Mini-Projects of the ATDB course
This web page presents information related to mini-projects of the ATDB course. The students have two possibilities. First, the group can choose a mini-project from the course. Second, the group can come up with its own mini-project proposal.
Mini-project proposals:
- Queries on the histogram-based representation of moving objects probability distributions
Moving objects databases contain data about positions of moving objects. In many cases, this data is probabilistic. For example, traffic management applications need to predict numbers of cars in the streets in the near future (e.g., in 15 mins). Since future speed and direction of cars is uncertain, it makes sense for a prediction algorithm to come up with a probability distribution for the number of cars.

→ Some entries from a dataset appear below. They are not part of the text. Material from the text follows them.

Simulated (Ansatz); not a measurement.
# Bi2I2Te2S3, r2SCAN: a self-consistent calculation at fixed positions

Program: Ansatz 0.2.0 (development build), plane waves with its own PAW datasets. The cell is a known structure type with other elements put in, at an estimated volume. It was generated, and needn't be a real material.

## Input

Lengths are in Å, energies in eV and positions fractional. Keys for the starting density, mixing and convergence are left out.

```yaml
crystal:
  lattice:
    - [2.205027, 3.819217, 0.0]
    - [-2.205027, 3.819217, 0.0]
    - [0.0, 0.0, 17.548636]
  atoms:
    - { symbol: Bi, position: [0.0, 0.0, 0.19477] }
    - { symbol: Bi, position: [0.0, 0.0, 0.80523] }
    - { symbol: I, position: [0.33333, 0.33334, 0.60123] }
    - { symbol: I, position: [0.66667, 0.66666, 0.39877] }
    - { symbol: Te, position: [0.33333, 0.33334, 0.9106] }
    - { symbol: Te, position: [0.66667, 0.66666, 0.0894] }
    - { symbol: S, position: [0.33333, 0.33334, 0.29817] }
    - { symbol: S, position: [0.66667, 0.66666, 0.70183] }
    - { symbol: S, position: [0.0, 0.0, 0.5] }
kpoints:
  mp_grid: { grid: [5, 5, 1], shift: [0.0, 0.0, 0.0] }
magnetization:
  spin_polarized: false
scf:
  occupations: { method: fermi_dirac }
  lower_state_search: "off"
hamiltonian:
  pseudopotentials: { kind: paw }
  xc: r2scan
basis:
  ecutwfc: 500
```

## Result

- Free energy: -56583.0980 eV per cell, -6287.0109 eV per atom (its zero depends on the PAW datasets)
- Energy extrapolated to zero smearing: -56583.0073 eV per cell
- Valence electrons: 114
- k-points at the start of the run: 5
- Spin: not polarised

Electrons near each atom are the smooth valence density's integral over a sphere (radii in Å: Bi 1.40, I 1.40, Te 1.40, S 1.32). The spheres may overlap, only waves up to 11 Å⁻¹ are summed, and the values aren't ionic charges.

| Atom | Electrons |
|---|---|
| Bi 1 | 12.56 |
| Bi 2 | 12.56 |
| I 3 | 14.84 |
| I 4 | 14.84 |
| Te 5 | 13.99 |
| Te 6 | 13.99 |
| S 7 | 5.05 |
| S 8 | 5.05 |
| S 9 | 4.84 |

An efficient way of representing probability distributions is based on histograms. For example, the histogram-based representation of a probability distributions for the number of cars on street X may looks as follows: P = {([0;10], 0.2), ([11;20], 0.3), ([21;35], 0.5)}. An interesting type of queries for the histogram-based probability distributions is called probability queries. These are queries of the form "Given a probability distribution, P, for a number of cars in street X, what is the probability that the number of cars is greater than 15". Since the histogram-based probability distributions are approximate, there are several types of answers to probability queries: pessimistic (lower bound), optimistic (upper bound), and weighted ("average").
The goal of this mini-project is to implement a data type for the histogram-based representation of probability distributions and to efficiently implement operations for pessimistic, optimistic, and weighted answers to probability queries.
Literature:
- I. Timko, C. E. Dyreson, and T.B. Pedersen. Extending OLAP with Probabilistic Measures. Submitted to the VLDB Journal. .pdf
- Evaluation of precision of the histogram-based representation of moving objects probability distributions
Moving objects databases contain data about positions of moving objects. In many cases, this data is probabilistic. For example, traffic management applications need to predict numbers of cars in the streets in the near future (e.g., in 15 mins). Since future speed and direction of cars is uncertain, it makes sense for a prediction algorithm to come up with a probability distribution for the number of cars.
An efficient way of representing probability distributions is based on histograms. For example, the histogram-based representation of a probability distributions for the number of cars on street X may looks as follows: P = {([0;10], 0.2), ([11;20], 0.3), ([21;35], 0.5)}. Since the histogram-based probability distributions are approximate, it is important to evaluate their precision. This can be done by computing the Kullback-Leibler divergence between the "true" distribution and its histogram-based representation.
The goal of this mini-project is to implement a data type for the histogram-based representation of probability distributions and to efficiently implement operations for computing the Kullback-Leibler divergence between distributions.
Literature:- I. Timko, C. E. Dyreson, and T.B. Pedersen. Extending OLAP with Probabilistic Measures. Submitted to the VLDB Journal. .pdf
- Wikipedia. Kullback-Leibler divergence. link
SECONDO system
The common goal of the mini-projects of the MS course is to extend a data model and a query language of SECONDO database management system. The extension will take the form of a collection of related data types with associated operations. In SECONDO, this collection is called algebra module.
This is a list of important documentation about SECONDO (you can find more on their homepage):
- Overview of SECONDO
- User Manual
- For programmers:
It is recommended to install SECONDO on your computer. Useful links:
How to run Secondo in the computer lab:
- Start SECONDO server:
- Start a new shell.
- Type: source /opt/secondo/.secondorc
- Type: cd /opt/secondo/bin
- Type: ./SecondoMonitor
- After some messages, type: startup
- Start query optimizer:
- Start a new shell.
- Type: source /opt/secondo/.secondorc
- Type: cd /opt/secondo/Optimizer/
- Type: ./StartOptServer
- Start Java GUI:
- Start a new shell.
- Type: source /opt/secondo/.secondorc
- Type: cd /opt/secondo/Javagui/
- Type: ./sgui